Whether your computer holds business documents, personal records or photos, backing up your files is an important — and often neglected — task. We’ve all heard from people who’ve had their hard drive crash and lost all of their data. A friend of mine lost all of the photos from her son’s first six weeks of life. She was devestated, as you can imagine!
There are many reasons that we put this task off week after week and year after year. The cost of external storage, while significantly less than it’s been in the past, can still be a strain on a tight budget. Other times, we put off setting up an online backup account simply because we really don’t think it will happen to us — until it does.

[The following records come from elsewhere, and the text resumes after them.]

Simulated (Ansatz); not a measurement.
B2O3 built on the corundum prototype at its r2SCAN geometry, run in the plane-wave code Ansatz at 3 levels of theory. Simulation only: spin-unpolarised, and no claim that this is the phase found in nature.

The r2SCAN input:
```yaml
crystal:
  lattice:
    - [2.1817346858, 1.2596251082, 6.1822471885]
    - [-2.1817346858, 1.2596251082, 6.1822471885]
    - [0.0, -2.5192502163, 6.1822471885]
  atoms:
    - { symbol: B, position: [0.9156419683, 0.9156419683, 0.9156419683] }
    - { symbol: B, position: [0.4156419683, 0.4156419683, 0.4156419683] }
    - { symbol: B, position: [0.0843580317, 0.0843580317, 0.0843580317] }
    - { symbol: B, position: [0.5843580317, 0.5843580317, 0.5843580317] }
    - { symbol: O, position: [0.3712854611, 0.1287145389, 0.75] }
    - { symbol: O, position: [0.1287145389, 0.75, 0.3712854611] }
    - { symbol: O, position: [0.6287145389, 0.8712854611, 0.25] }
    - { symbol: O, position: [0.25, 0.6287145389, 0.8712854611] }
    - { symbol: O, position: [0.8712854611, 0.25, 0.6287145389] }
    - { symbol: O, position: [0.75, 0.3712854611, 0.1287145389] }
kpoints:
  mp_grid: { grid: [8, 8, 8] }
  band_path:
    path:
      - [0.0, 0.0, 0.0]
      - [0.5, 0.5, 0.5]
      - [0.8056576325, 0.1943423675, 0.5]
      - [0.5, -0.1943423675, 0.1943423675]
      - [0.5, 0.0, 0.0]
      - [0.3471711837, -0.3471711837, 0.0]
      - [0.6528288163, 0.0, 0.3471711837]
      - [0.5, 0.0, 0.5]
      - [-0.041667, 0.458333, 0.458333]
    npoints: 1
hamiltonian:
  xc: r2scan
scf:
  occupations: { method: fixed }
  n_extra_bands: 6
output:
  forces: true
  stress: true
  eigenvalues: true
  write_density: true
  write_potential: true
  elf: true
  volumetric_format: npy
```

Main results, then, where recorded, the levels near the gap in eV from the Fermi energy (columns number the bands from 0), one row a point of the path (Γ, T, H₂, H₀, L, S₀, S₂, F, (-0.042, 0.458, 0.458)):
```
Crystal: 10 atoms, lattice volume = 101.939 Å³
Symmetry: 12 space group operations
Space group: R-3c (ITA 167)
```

There are dozens of different options available for reliable and secure backups, but today I’m going to touch on just five of them. My hope is that you’ll take a few minutes this weekend to set up your backup so that you don’t write to me in six months or a year and tell me that you wish you had because you just lost everything!
Mozy was the first online backup solution I came across, and I used it faithfully until we moved to a house that only had satellite internet, making picture backups painfully slow. At $5 a month, this service is inexpensive enough to justify the cost in almost any budget. Even better, if your data consists of mostly documents and spreadsheets rather than pictures and music, you can set up a free account with 2 GB of storage space.
Mozy automatically backs up the latest version of a file after even the smallest change. Their data is encrypted and secure during transfer and while in storage. Backups can be scheduled so that they run automatically, and maintenance backups are generally very fast (unless you’re adding a lot of pictures or music in between them) as Mozy searches for and backs up only the files that have changed since the last backup.
Carbonite is another online backup solution. They do not offer monthly payment plans, but their yearly plan is the same as Mozy’s (essentially $5/mo with one month free) at $54.95. An important difference between the two plans is that Carbonite also gives you remote access to your files from any computer anywhere with your username and password!
USB Thumb Drive
If you’d prefer to have your backups physically in your posession, USB thumb drives are a popular alternative. Starting under $10 (for a 2GB thumb drive), thumb drives are a great choice for someone who is backing up documents and spreadsheets and wants their files to be portable and easily transferred between computers.
An obvious danger of any physical backup is that the hardware can break or get lost or stolen. Another downside of using thumb drives is your backups are no longer automatic and you’ll have to take the time every day or every week to do them manually.
External Hard Drive
External hard drives are a more sophisticated alternative to thumb drives. While you still deal with the negative aspects of having hardware that can get broken, lost or stolen, the FreeAgent Go also has a docking station and proprietary software package that allows you to set up scheduled backups. External hard drives also hold significantly more data and allow you to easily access and transfer your files between computers.
Finally, in the absence of any of the above backup solutions, you can simply back up your files to CD or DVD. Chances are that you’re not going to want to do this daily, and you’re probably going to end up with dozens of discs fairly quickly, but something is better than nothing when it comes to backing up files!
If you currently back up your files, what service or hardware do you use? If not, what’s stopping you?